Byline: Scott Malone

NEW YORK — The textile industry just can’t catch a break.
Cone Mills Corp. last week warned that the continuing weakness in the denim business would leave its third-quarter results below analysts’ projections, but gave no specific numbers. Analysts had already been expecting the company to lose money.
The company also said that G. Watts Carr 3rd, 56, would be retiring as president of Cone Textile Group.
The earnings announcement came one day after Burlington Industries Inc. said that the denim downturn would cause its results for the quarter to fall 25 to 35 percent below Wall Street’s consensus.

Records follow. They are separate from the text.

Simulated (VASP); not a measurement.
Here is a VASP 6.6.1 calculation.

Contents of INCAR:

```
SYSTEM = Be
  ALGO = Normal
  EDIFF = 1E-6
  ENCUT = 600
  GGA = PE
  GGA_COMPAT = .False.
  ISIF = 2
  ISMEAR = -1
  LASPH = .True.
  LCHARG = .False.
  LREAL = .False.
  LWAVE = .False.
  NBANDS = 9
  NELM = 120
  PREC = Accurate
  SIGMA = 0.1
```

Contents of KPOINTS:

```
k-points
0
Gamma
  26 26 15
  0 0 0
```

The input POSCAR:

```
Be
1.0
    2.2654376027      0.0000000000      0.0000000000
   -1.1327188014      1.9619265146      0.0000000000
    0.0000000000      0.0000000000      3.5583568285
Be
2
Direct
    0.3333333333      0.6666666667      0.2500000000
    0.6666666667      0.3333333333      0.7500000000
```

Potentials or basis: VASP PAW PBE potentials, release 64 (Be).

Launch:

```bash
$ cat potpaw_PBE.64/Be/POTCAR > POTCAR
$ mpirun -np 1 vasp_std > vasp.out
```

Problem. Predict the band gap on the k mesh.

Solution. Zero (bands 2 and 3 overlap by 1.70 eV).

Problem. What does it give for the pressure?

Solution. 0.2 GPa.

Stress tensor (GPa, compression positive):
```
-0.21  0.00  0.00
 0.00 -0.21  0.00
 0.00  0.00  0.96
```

Analysts were left scrambling to re-do their financial forecasts for the denim industry. A Friday afternoon check with First Call showed that three of six analysts covering Cone had lowered their estimates on the company’s performance in the quarter, to an average loss of 15 cents from an average loss of 2 cents. One of three analysts covering Galey & Lord Inc. had entered a lower estimate: to a loss of 38 cents from break-even for the September quarter.
In a statement, Greensboro, N.C.-based Cone blamed the weakness on “slowing retail sales of basic denim jeans, an oversupply condition in denims and related near-term inventory adjustments made by customers.”
Observers pointed to a shift in shopping patterns among young people — key denim consumers — to newer retail channels and newer jeans brands, all of which are not as closely tied to domestic denim producers.
“It sounds like a continuation of last year’s trouble in a channel — J.C. Penney. The middle-of-the-road department stores are having a hard time of it,” said Thomas J. Lewis, analyst with C.L. King & Associates, Albany, N.Y.
Analysts noted that younger shoppers are turning their attention towards branded specialty stores, like The Gap and Abercrombie & Fitch, and away from Sears and Penney’s.
“I hate to offer a sample of one, but yesterday, my 16-year-old started asking what it is like to shop in a department store,” Lewis said.
Mills have pointed to a number of factors driving prices down, including decisions this year by Thomaston Mills Inc. to close its denim operations and India’s Arvin Mills to close its U.S. warehousing operations. Both began liquidating their inventories this summer. And despite those closings, analysts suggested, even more consolidation may be ahead for the industry.
“As long as the same people are out there making the same amount of denim, or having the same amount of capacity, this situation is not going to right itself,” said Kay Norwood, analyst with Wachovia Securities Inc. “Clearly, everybody recognizes that something needs to be done to reduce capacity in the industry, but I don’t see anybody stepping out and saying, ‘I’ll do it.”‘
Currently, denim-making capacity in the Western Hemisphere ranges from 14 to 17 percent over demand, according to various industry estimates. And that overcapacity is making it difficult for mills to earn adequate returns on the yards they sell, Norwood added.
“If they’re not running full, they’re not going to get price increases,” she said. “If they’re not getting price increases, I don’t see how any of them are going to make any money.”
Also on Friday, Standard & Poor’s placed Cone Mills on credit watch, “with negative implications.” It had placed Burlington on credit watch, also negative, on Thursday. Galey & Lord has been on credit watch, also negative, for “several months now” according to Jayne Ross, a credit analyst with the agency.
The earnings revisions somewhat overshadowed Cone’s announcement that Carr plans to retire Sept. 30.
Carr joined the company in 1996 as president of Cone Denim North America. Earlier this year, he was named an executive vice president of the company and president of Cone Textile Group, adding responsibility for casual woven fabrics.
In a statement, Cone president and chief executive officer John Bakane said, “We greatly appreciate the leadership Watts has given to the Cone Textile Group and we wish for him an enjoyable retirement from the battles we all face in the textile industry. In order to further streamline the management structure, Cone will not fill the vacancy created by Watts’ decision to retire.”
A Cone spokeswoman said that all executives who had reported to Carr will report to Bakane.
The statement said that Carr intends to “devote more time to personal and family activities,” which includes seats on several boards of public and private organizations.
Before joining Cone, Carr served for three years as director of business and industry development at the North Carolina Department of Commerce.
Carr could not be reached for comment.
Analysts could point to few clear reasons for Carr’s retirement, though some suggested that the current black mood of the textile industry could have been a factor.
“Do people see the handwriting on the wall and figure, you need to cut costs, and therefore I’ll make this easy? I don’t know,” said Norwood, of Wachovia.